Getting the bike up and ready to go touring is probably going to add another few hundred on that :sad:

Im hoping 1200 all in... and the bike will be up to spec and ready to eat the tarmac!
 

blockend

New Member
Bring back Raleigh. Randonneurs came with Brooks Pro saddle, pedals, pump, cages, bottles, spare spokes on special brazing, guards, racks and touch-up paint. Shall we say £250's worth in today's money?
 

dellzeqq

pre-talced and mighty
Location
SW2
a friend is currently on her way to Kazakhstan on the Fahrad that you can see on hubbike's link.
 

vorsprung

Veteran
Location
Devon
I recently got an old steel framed 80s Peugeot MTB from the dump, for free. I put a different front wheel on (another dump acquistion), new grips, saddle and brake levers/blocks/cables, a used 8 speed chain and some special offer 26" semi slick Schwalbe Marathons from Spa Cycles. Total cost to me less than 100 quid

Could I ride it to Kenya? Probably

It's my daughters bike now so I am not allowed to ride it across Africa :smile:

oh, btw if you are thinking "I wouldn't want to build a bike" you are doing the wrong challenge. If you ride a bike that far you will end up fixing it, best learn how to now before you start
 

Brains

Legendary Member
Location
Greenwich
I'd use the Dawes Galaxy as the 'benchmark' bike and compare all others to this one.

My personal preference would be to go for the Thorn Nomad or the Thorn EXP (although the EXP may be double your budget) but a 2nd hand Nomad may be obtainable as Thorn buy their old bikes back when people upgrade.

A second hand Thorn would be a lot better than new lower spec bike
 

samid

Guru
Location
Toronto, Canada
Mildly off-topic, but does anyone else find it annoying that a "complete" touring bike, priced carefully at just under £1000, does not include anything that makes it capable of being used for touring: pedals, mudguards, bottle cages, even racks? I suspect that saddle won't be tour-ready either.
If I were buying a new touring bike, I would much prefer it to come without pedals, saddle and racks unless they were Time Z-Control's, Brooks Team Pro and Tubus Cargo.
 

andym

Über Member
personally I'd get an 456 or inbred from on-one.co.uk plus wheels from Harry Rowland or Spa Cycles.

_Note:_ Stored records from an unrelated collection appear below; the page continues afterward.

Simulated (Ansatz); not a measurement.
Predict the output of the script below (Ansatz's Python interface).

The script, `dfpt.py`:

But if you want something off the shelf then an LHT is probably a good bet.

Mildly off-topic, but does anyone else find it annoying that a "complete" touring bike, priced carefully at just under £1000, does not include anything that makes it capable of being used for touring: pedals, mudguards, bottle cages, even racks? I suspect that saddle won't be tour-ready either.

Well yes and no. If they specced the stuff I would have chosen anyway (at OEM prices) then great. But if it means buying stuff I don't want, or already have, and then having to eBay it then it's not quite so attractive.